Tolerance and respect for differences are important: what do we mean by them? Can it be more than a kind of armistice – that I live my life and you live yours; as long as we all obey the law what I do is none of your business? We live  in a democracy, so you could be expected to try to change the law to make it more hospitable to your way of life and less to mine. The BNP, for instance, want to ban interracial relationships. They say they will limit themselves to democratic methods.   Some religious groups call for the extension of the blasphemy law to cover all religions and demand that it should be strictly enforced. Others suggest that sexist religious courts (which would also look askance at interreligious marriage) should adjudicate marriage and divorce between members of the same religion. How should we oppose such ideas? If abiding by the law is not enough, how should we persuade people to adopt these fundamental values of a liberal society? How much cultural autonomy can equality allow? How do we ensure that nobody is seen to get ‘special treatment,’ provoking resentment in others?

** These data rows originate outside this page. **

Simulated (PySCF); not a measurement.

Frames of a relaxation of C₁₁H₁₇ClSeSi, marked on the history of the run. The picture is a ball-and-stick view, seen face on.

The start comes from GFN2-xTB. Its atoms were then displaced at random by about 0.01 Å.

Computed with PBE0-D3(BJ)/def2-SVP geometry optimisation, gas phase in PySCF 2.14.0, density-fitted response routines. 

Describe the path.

In a country – and particularly in cities like London – where many citizens have strong cultural and family ties to other states, what does it mean to be British? Even people who don’t actually have more than one passport often feel they belong at least partly to more country. Britain hasn’t quite got the same handle on hyphenation as the United States. There you are civilly ‘-American’ even if culturally also something else.  Would that work here, and what are the alternatives?

Finally how will it play in Pontefract? For too long a liberal elite has been contemptuous of ‘Middle Englanders who cling to their Daily Mails and pints of Carling’ – how should the case for civic multiculturalism not fall
into that trap?

Comments please!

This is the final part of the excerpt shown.